Last.fm is built on those trendy Web 2.0 ideas: the long tail, tagging, and user profiles. The assumption is that like-minded (people using the same tags, listening to the same music) people will like similar music. so last.fm doesn't set out to describe music at all, just graph trends of who listens to what, and what tags they use to describe it.
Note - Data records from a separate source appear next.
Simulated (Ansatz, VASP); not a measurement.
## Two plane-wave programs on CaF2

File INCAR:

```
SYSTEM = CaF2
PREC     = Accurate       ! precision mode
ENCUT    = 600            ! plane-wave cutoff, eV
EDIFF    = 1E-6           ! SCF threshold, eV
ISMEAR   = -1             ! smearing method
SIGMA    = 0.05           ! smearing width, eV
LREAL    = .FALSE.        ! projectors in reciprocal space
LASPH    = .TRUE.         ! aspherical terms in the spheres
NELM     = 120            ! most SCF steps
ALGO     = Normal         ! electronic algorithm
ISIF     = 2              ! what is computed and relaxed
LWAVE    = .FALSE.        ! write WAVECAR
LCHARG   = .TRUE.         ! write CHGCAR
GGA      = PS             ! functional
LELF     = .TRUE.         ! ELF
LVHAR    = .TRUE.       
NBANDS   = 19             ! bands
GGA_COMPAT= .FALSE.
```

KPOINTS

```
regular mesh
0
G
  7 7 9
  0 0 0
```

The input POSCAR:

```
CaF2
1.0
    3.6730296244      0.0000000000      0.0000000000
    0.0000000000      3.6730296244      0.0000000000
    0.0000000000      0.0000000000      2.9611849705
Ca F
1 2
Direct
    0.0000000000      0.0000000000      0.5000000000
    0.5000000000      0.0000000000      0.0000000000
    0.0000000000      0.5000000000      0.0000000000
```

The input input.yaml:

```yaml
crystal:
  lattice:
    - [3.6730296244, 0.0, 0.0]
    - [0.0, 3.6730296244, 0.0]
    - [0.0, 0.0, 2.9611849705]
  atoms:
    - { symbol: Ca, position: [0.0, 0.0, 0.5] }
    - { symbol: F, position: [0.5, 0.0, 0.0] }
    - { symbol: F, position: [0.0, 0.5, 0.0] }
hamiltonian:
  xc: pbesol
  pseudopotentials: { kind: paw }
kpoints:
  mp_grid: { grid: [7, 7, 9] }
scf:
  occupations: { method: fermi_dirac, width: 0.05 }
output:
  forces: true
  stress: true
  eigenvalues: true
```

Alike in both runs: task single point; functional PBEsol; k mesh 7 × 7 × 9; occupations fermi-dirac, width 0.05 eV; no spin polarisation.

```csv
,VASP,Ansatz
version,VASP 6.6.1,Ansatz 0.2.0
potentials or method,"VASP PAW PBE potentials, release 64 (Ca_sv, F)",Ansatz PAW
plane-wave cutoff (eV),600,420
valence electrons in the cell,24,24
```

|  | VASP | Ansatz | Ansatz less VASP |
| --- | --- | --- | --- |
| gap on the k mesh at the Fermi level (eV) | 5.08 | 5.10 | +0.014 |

Both sites provide a nice web-based music player. Both players pretty well suck at doing "What bands sound like Hot Water Music?" The only music I've found through either radio player, i found through last.fm's 'recommendation radio'. That service only works for people who have an account, and submit tracks to it. As a service, as much as i think letting 'experts' tell you what you should like is a bad idea, right now it doesn't do a whole lot worse.

Scene

Amid recent debate over the future of the music industry, there's mention of music scenes moving out of local record stores. The scene, which in loose terms means 'the way people discover, share, appreciate, and acquire new music', is not moving to pandora. it is moving to myspace, mp3 blogs, and last.fm. Why last.fm and not pandora?

I have a profile on last.fm. I write journals, it shows people what I listen to, What I tag, and who i go to shows with. The music i've found on last.fm that i really like, i find through other profiles. I read someone's journal about their favorite metal vocalists (recommended to me because she included Mikael Åkerfeldt ), and found out about Ulver, whose brilliant 'Blood Inside' is now one of my favorite albums. When I first joined the site, i listened to 800 tracks the first week, just so i could have the 'neighbors' feature. when they showed up, I visited all their profiles, and found out they were all listening to Stars, and I wasn't.

This is the sort of stuff that happens at small record stores, and at shows. last.fm and myspace are becoming places for it to happen online, without geographic necessity, and without the sort of condescention you'd normally endure from an indie kid when you haven't heard of the new cool bands.

The Long Tail

Pandora's idea of music experts is not new. Nor is last.fm's idea of finding music from people around you. Pandora's top-down model is the same model as radio, record labels, MTV, and american idol. It's not that liking pop is bad. I've certainly had some 'uncool' taste at times. But liking pop because you've been told it's 'better' is bad. Last.fm's model is the same one as making mix tapes, going to shows, and hanging out in record stores. do yourself a favor.